Been banging my head against the wall on this one all day and am getting close to my wits end on this. Looking for some fresh perspective.
Sample Input Text:
(line breaks added for clarity, not in actual data )
</div>#My Novel<br />
##Chapter1<br />
It was a dark and stormy night<br />
##Chapter 2<br />
The End
Desired Output
</div><h1>My Novel</h1><br />
<h1>Chapter1</h1><br />
It was a dark and stormy night<br />
<h1>Chapter 2</h1><br />
The End
Actual Output
</div><h1>My Novel</h1><br />
##Chapter1<br />
It was a dark and stormy night<br />
<h1>Chapter 2</h1><br />
The End
Here is the match expression
(formatted for easy reading, comments/linebreaks are not in expression)
(?<preamble>
(
([<]\/\w+\d*[>])|([<]\w+\d*\s*\/[>]) #</tag> or <tag />
)
\s* #optional whitespace
)
(?<hashmarks>
\#{1,6} #1-6 hash marks
)
(?<content>
.+? #header content
)
(?<closing>
([<](br|\/\s*br|br\s*\/)[>]) #<br>,</br>, or <br />
)
Here is the replace Expression
${preamble}<h1>${content}</h1>${closing}
If it matters I am using the following C# regex.replace overload:
Regex.Replace(Source,SrchExp,ReplExpr,RegexOptions.IgnoreCase)
The question (finally)
Can anyone see why it is replacing #My Novel and ##Chapter 2, but not ##Chapter 1?
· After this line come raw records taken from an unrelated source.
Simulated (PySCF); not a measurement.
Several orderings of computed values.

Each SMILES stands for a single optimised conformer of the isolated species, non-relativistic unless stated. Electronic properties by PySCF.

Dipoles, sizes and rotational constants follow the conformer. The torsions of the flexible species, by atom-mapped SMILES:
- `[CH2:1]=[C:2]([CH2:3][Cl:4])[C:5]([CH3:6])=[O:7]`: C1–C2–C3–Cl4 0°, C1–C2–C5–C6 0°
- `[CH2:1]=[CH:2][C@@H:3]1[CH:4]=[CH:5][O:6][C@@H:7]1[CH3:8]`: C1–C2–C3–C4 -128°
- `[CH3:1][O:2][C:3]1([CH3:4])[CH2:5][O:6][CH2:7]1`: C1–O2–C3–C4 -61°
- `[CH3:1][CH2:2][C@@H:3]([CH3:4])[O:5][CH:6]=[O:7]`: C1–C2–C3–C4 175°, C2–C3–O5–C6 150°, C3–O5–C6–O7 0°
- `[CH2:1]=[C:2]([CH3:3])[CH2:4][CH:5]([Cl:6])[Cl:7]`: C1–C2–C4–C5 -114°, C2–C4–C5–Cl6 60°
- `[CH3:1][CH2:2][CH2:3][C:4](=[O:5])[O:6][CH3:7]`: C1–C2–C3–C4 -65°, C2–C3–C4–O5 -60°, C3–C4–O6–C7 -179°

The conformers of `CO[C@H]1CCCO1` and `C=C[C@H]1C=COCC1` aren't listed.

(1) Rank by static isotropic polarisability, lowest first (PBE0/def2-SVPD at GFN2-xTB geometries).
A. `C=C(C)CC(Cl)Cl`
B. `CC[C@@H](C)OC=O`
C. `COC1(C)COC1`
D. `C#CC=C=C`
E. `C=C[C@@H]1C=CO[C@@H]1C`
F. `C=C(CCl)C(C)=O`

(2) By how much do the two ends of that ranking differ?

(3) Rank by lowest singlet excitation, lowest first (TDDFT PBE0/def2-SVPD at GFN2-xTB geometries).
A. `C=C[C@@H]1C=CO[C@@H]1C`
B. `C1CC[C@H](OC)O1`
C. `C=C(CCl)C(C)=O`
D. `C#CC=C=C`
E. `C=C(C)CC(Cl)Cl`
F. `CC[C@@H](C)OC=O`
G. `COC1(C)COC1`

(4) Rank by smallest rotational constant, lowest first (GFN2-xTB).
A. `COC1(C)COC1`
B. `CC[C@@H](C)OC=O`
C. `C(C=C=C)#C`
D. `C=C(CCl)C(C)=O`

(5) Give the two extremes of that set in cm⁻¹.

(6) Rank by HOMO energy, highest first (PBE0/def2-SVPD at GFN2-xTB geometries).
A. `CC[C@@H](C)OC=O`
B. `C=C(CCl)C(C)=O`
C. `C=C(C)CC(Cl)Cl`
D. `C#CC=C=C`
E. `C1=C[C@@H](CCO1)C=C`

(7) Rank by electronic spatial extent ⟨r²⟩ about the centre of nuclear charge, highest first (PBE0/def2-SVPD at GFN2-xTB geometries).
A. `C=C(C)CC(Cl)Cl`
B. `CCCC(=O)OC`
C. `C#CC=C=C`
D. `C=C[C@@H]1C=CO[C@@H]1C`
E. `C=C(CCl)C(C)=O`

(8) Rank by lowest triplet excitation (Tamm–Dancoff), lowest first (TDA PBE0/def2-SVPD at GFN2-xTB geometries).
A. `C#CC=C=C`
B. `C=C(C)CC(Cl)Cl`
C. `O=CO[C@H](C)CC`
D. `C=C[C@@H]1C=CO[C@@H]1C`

Sorry for the long post, and hopefully I didn't munge anything trying to format it to make it readible for SO.
Update:
One more thing that might help. Adding an extra break tag right after "Novel" makes the provided code start working perfectly. No idea why yet.
Sample Input Text (modified):
</div>#My Novel<br /><br />
##Chapter1<br />
It was a dark and stormy night<br />
##Chapter 2<br />
The End